These transplants “hate what New York City has become” – complaining of crime and the stench of weed, she said.

While many miss New York’s energy, there’s no turning back after going through the hassle of selling their apartments and wrangling with the IRS to obtain Florida residency, Holland added.

David Feingold, the Miami-based CEO of Broadstreet Global, said he has at least 20 people in his organization who have put in a request to relocate from New York City to South Florida in the last 18 months.

“Taxes and weather have existed since the beginning of time in New York,” Feingold told The Post. But what changed in the last 18 months is the “cumulative effect” of crime and immigration, he added.

Feingold said that none of the people who moved from New York to South Florida have regretted their decision.

“That’s the amazing thing — I thought I would get complaints about the lack of art and culture that you can only find in New York,” he said.

Instead, the New York transplants have “bought themselves a boat, a bag of golf clubs and they have been able to find alternative outlets for their time.” Feingold added: “People have offset what they lost by leaving New York.”

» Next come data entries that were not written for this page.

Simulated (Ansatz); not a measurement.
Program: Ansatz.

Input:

David Goldberg, a general partner at Miami-based Alpaca VC, said he and his family initially moved to Florida in August 2020 for what they saw as “kind of like a ‘try before you buy’” – and never left.

“It is a significantly better place for me and my family to live from a personal and family perspective,” Goldberg said.

While good weather and no state income tax are both positives, Goldberg said Miami has a unique cultural identity that has grown as the city evolved into a budding tech hub.

“I think we’ve all recruited a bunch of people to come down here,” he added.